Bengaluru (Reuters) – The Indian rupee inched lower on Monday, tracking the decline on Asian peers, while traders eyed clues on the Federal Reserve rate hike path this year from its chief’s congressional testimony this week.
The rupee was trading at 81.99 per dollar by 10:24 a.m. IST after closing at 81.93 in the previous session. It rose to 81.8575 on Friday, its highest since May 12 on Friday, and saw its best week in over three months.
U.S. markets are closed on Monday in observance of Juneteenth.
Asian currencies were trading between 0.2%-0.9% lower on Monday. The dollar index was little changed against major peers after falling 1.2% the previous week, the most in five months.

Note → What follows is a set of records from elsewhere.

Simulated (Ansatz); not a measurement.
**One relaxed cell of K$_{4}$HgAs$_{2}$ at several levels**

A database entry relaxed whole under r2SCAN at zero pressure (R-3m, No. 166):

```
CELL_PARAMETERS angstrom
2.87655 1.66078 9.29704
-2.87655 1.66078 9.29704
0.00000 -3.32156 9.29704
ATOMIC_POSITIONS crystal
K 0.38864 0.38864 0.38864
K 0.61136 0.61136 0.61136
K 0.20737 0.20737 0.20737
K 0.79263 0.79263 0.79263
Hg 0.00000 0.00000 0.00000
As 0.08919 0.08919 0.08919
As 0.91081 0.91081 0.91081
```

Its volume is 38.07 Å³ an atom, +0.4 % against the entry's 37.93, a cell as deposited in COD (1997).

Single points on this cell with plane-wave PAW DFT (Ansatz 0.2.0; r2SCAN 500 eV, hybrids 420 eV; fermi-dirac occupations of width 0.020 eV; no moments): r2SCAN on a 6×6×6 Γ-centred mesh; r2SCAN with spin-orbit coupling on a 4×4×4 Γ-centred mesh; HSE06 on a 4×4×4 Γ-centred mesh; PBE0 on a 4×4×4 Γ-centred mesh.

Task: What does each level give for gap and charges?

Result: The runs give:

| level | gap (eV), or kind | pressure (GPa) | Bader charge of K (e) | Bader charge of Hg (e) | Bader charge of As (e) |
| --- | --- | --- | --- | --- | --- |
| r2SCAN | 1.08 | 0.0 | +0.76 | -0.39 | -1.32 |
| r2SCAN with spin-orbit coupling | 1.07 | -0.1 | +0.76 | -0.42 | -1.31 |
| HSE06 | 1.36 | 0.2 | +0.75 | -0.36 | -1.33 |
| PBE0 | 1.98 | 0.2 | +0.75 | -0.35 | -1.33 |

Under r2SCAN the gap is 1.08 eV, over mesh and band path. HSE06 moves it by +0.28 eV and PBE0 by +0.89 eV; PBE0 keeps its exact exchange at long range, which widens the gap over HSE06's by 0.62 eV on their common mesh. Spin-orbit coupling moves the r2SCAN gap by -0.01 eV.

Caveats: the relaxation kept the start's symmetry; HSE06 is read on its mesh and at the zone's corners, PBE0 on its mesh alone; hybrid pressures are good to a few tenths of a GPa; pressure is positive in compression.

As Asian currencies are weak, there is not much reason for the USD/INR pair to fall sharply, said Anil Kumar Bhansali, head of treasury and executive director at Finrex Treasury Advisors LLP.
After several central bank rate decisions last week, investors will watch out for comments from a host of Federal Reserve speakers this week, including Chair Jerome Powell’s congressional testimonies on Wednesday and Thursday.
Last week, the Fed kept rates unchanged but signalled two more rate hikes in 2023.
Investors are currently pricing in a 69% probability of a quarter-basis-point hike in July.
However, bets of further rate hikes have ebbed slightly after mixed U.S. data last week.
Weaker activity and employment, together with a more pronounced moderation in core inflation, will ultimately persuade the Fed that it does not need a final hike in September, Capital Economics said in a note.
Still some Fed officials struck a hawkish tone on Friday.